Nowadays, parents are much more likely to check the school website before calling to see if it’s closed or to learn about school-wide events. But school websites can be used for more than just hubs of information.
Many studies show a direct correlation between parents who are engaged and successful students. Dr. Karen Mapp of the Harvard Graduate School of Education believes “students with engaged families acquire literacy skills faster, earn higher grades and test scores, enroll in higher-level programs, have better behavior in class, and attend school more regularly.”
If, in fact, students are more likely to be successful in school when their parents are more engaged, educators should also consider teacher and classroom web pages as valuable resources to spur more engagement. Here are a few ideas to get you started.
Interactive content is key to successful engagement.
The convenience of the digital age can sometimes remove the need for real relationships between parents and teachers. Because it’s so easy for parents to get their questions answered through a quick email, the partnership can fade. Use engaging content on your classroom web page that goes beyond merely answering questions. Give parents a “window” into their children’s everyday experiences. The idea is to engage parents so that they take an interest in visiting the school more often.
Getting every teacher involved will motivate parent participation.
The consistency of teacher web pages illustrates to parents the dedication and commitment to teacher-parent partnership. The pages can be used to express the vision and mission of the classroom, as well as to demonstrate how teachers are meeting classroom goals.
Publish content that will help parents connect with the classroom.

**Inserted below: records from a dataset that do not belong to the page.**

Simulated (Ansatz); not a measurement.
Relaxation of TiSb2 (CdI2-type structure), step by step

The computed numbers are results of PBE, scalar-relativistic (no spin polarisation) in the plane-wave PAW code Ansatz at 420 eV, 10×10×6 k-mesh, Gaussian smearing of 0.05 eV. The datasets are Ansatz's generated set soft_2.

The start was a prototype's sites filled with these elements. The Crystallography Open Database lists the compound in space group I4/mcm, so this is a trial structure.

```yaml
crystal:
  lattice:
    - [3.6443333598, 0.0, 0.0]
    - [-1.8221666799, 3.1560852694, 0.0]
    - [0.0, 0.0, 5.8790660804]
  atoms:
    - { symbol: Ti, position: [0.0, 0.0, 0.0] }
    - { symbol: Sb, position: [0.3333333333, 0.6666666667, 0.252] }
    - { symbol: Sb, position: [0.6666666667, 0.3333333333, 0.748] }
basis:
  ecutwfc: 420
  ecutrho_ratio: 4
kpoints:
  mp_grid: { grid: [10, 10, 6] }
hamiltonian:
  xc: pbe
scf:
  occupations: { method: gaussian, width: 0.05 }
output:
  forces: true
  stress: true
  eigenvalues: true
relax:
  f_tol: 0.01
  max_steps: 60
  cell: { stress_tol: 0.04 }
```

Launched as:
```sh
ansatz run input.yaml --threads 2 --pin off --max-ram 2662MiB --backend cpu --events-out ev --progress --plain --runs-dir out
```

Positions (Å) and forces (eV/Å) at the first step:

Look at web pages as more than just information repositories. To engage parents, post photos, videos and homework, so parents have insight into classroom activities and ultimately feel more involved. Here are a few pointers on what parents might want:
- Helpful homework insights and links
- Teacher blog posts recapping the day
- Invitations to events and activities
- Candid photos of classroom activities
- Examples of student work
Starting a web page for your class might seem like an additional task on top of the other responsibilities you have, but getting a web page started can be a very simple process with a huge payoff.